Five members of JAS drove down to Monroe County for the annual summer shorebird trip. Each year we pull a DNR permit to allow car access on the dikes of this facility. Our usual shorebird experts were unable to lead the group this year. But since birders live by Blanche DuBois’s maxim that you can “always rely on the kindness of strangers,” we had lots of help from fellow travelers along the dike.
After the usual activity of eagle, cormorant, gulls, & terns observed where the Huron River dumps into Lake Erie, we went into the series of dikes of this complex. It was looking very dry this year, but then one of the canals in the Schlager unit looked promising. There were several shorebird species there but a bit far for us to identify all of them. Among the group were two large sandpipers that could have been godwits, but we were unable to confirm due to distance.

(Steve Jerant)
Looping around to the west we got much better looks at the birds. This was one of the two best spots of the day. Those two large sandpipers were indeed the Hudsonian Godwits that we had seen earlier. There were also Wilson’s & Red-necked Phalarope, Baird’s, Least and Semipalmated Sandpipers. We got a tip about a very birdy area in Cell 3 in the ‘banana’.

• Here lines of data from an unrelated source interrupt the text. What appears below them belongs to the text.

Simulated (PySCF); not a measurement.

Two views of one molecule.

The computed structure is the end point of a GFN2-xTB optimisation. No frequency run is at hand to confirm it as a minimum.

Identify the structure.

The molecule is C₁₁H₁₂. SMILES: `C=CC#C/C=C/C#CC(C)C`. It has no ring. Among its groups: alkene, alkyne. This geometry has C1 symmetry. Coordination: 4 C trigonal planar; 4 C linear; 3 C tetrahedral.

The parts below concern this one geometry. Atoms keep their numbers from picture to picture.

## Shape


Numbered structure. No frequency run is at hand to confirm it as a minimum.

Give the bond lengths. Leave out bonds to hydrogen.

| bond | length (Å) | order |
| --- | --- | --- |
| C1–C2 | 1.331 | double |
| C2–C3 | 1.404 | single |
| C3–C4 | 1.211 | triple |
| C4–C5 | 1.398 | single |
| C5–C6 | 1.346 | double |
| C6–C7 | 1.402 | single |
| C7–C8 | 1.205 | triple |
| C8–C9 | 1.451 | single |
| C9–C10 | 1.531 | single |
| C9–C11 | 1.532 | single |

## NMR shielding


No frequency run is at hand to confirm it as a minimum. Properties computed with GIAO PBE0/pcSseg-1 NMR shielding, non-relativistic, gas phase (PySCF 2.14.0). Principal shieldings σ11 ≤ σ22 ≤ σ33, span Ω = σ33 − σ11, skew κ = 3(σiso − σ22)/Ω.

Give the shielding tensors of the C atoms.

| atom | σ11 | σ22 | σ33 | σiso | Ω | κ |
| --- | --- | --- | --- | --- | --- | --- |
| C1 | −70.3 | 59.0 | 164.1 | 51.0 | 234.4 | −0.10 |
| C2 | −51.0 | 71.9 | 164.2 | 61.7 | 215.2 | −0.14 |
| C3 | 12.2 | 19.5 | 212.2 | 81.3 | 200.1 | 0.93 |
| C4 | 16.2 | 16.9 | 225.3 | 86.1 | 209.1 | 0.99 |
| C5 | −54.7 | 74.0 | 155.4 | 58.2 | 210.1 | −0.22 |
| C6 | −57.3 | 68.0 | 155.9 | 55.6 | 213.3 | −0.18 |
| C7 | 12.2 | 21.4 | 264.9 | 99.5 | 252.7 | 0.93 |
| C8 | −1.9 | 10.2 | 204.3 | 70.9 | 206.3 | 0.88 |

While driving the middle causeway, we saw one of the birds on our watchlist, a Whimbrel. It was doing its best Killdeer impression just walking down the road not bothered by a few thousand pounds of steel coming up on its back.
After lunch we walked into the Cell 3 pond. I’ve never walked on dried mudflat soil like this. Each clay block was free floating and moved a bit when you tread on them. There was an active mudflat with 75 shorebirds and ducks. Here we saw Ruddy Turnstone, Long-billed Dowitcher, Ruddy Turnstone, Buff-breasted Sandpiper, and Pectoral Sandpiper.

Cell 3 dried mudflat underfoot and pond in the distance. (Steve Jerant)
We had been seeing large numbers of American White Pelicans throughput the day. On our way back out we got a good angle to see three groups sitting in one view. I counted about 200.
We observed 60 species including 18 shorebirds, 10 waterfowl, and 10 other wetland species.